Artist: Large Professor
Album: First Class
Rating: 7.5 / 10
Reviewer: A to the L
“Queens represent, buy the album when I drop it.”
I’m sure when Large Professor ended his guest verse on A Tribe Called Quest’s ‘Keep It Rollin’ with this line, he didn’t anticipate how long we would have to wait before having a chance to cop his album. Nine years is a hell of a long time, even for a cat like Extra P who is as skilled on the boards as he is on the mic. So can an official Large Professor album still fit into the ever changing landscape of Hiphop today? Many would think so – the clamour on Ebay everytime someone decides to auction their copy of his bootleg album on Geffen, or the classic Main Source “Breakin’ Atoms” LP certainly suggests that people still wanna hear his words. His production work on past Nas, Akinyele and ATCQ albums still gets regular rotation by heads worldwide, while his latest outing on the boards on the old-track-on-new-album ‘You’re Da Man’ for Nas’ “Stillmatic” longplayer suggests that he hasn’t lost the magic touch. With many people fiending for Rakim’s Dre-fuelled reappearance on wax, is it possible that another true Hiphop great could surpass the R with his own “back from the dead” act?
The opening intro certainly bodes well for the rest of the album. Its a quick minute and a half opener with Extra P tossing off a nonchalant freestyle over ‘Illmatic’ era beats. Simple, effective, and devastating – a no-bullshit way to greet the slavering hordes.
‘Bout That Time’ follows a similar formula – a distorted horn sample runs in a quick loop over a high string section as a simple drum pattern directs the flow. Large Professor’s lyrics meanwhile follow the blueprint he laid down on his Main Source debut – clear, concise, and to the point delivered in the trademark casually arrogant Extra P manner. ‘Ultimate’ meanwhile raises the bar a little on the production stakes, as we’re treated to layers of strings and horns echoing in and out of the mix, giving this track a true anthemic feel.

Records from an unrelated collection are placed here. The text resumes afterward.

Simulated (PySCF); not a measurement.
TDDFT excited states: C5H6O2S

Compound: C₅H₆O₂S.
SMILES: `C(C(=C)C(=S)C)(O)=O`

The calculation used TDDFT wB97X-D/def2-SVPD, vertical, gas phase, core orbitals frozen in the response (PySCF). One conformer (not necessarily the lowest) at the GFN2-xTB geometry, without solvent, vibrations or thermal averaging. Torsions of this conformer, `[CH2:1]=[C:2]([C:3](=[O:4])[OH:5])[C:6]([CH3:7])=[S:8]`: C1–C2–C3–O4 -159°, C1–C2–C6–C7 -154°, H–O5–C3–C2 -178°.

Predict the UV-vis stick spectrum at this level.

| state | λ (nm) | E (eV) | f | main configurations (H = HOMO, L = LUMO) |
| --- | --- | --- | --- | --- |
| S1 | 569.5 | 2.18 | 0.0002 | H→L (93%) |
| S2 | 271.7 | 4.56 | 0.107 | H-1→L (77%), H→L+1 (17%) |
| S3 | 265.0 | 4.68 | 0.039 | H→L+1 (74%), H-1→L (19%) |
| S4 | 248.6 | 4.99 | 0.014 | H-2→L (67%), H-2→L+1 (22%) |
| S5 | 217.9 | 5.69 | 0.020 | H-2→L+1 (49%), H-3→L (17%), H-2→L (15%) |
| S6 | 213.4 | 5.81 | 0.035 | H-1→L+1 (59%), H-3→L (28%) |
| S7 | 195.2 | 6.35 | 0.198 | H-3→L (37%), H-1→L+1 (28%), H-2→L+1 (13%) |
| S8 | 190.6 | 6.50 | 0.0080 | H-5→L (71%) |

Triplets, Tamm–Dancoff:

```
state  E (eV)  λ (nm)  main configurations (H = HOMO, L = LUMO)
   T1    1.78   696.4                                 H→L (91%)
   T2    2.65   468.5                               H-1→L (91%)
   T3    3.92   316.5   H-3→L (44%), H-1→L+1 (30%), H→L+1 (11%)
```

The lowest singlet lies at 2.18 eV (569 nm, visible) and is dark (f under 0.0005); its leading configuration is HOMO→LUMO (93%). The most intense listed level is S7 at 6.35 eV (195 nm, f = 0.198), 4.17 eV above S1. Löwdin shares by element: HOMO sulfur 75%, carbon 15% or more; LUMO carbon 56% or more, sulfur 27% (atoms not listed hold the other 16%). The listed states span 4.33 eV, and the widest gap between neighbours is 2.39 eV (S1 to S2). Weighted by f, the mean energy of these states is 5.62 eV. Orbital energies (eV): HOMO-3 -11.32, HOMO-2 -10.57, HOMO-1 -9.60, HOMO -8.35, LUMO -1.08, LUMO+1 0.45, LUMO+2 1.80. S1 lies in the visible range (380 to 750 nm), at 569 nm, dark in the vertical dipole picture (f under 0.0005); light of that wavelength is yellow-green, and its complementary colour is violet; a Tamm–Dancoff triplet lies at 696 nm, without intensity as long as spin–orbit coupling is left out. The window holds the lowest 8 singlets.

It’s interesting to see Extra P pay homage to the cult Main Source track ‘Live At The Barbeque’ by bringing back two of the guests from that joint to guest on this album, and namechecking the original joint. First up, Nas repays the large debt owed to Extra P for putting him on that cut, and for his sterling production work on “Illmatic”, by dropping a guest verse on ‘Stay Chiselled (BBQ 2.1).’ The track is a straight throwback to the early 90’s style without ever sounding dating, and Nas just destroys the mic – “Stay chiselled like a boxer, wifebeater by Fila / Lou Ferrigno Arnold Schwarzenegger type stilo / Stay chiselled, check your paper nigga – bring the bar to your chest / Then push it up harder than the rest.”
‘BBQ 2.2’ follows hot on the heels, and unsurprisingly features the irrepressible Akinyele. As with his previous work, Extra P has gone to great pains to match the type of beat with the emcee flowing over it – in most cases, its Large Pro himself ripping the beat, but with ‘BBQ 2.1’ and ‘BBQ 2.2′, he’s worked hard to ensure that the beats are perfectly matched to the flows of Nas and Ak. Where Nas’ cut is more laidback, Ak’s is vicious with heavy kicks that match the vocal tones of this particular emcee.
There’s a sequence of tracks in the middle of this joint that illustrate exactly how dope Large Professor is both as an emcee and a producer. ‘Born To Ball’ is an extremely bouncy track featuring an understated guitar lick spread over mellow chimes and organs; ‘Kool’ is simply superb – a mesh of beautiful flute loops that throw up images of walking through Central Park in autumn rocking this in the headphones; ‘The Man’ slows things way down, flipping the same sample used on Nas’ ‘You’re Da Man’ over cinematic strings. All three tracks show different flavours. All three are excellent. And on all three Extra P blesses the mic with his trademark flow.
There’s a few sub-standard tracks too though – ‘Brand New Sound’ is musically dull, a stripped down track dominated by clap effects, with the vocals a little too low in the mix. ‘On’ features Busta Rhymes guesting, and as with many recent Busta appearances he manages to grate on my nerves – the situation is not helped by a repetitive audio backdrop though. ‘Large Pro’ doesn’t do a lot for me either – despite the best efforts of Extra P to blaze the steel, the track doesn’t stand up to the test. The positives far outweight the negatives though, and the album concludes strongly with the bubbly ‘Alive in Stereo’ and the disgusting beat on ‘Radioactive’ in particular standing out.
The thing that makes this album so attractive for me is the fact that is sounds so much like it could have come out ten years ago, and yet it STILL sounds fresh today. It’s a nice position for Extra P to be in, because those who are already aware of his relevance will snap this up and love it for the sound he’s produced, while those he may have missed him the first time around may be tempted by his work with Nas – I think these people in particular have a treat in store.
“Queens represent, buy the album when I drop it.” Believe what the man says. Pick this up.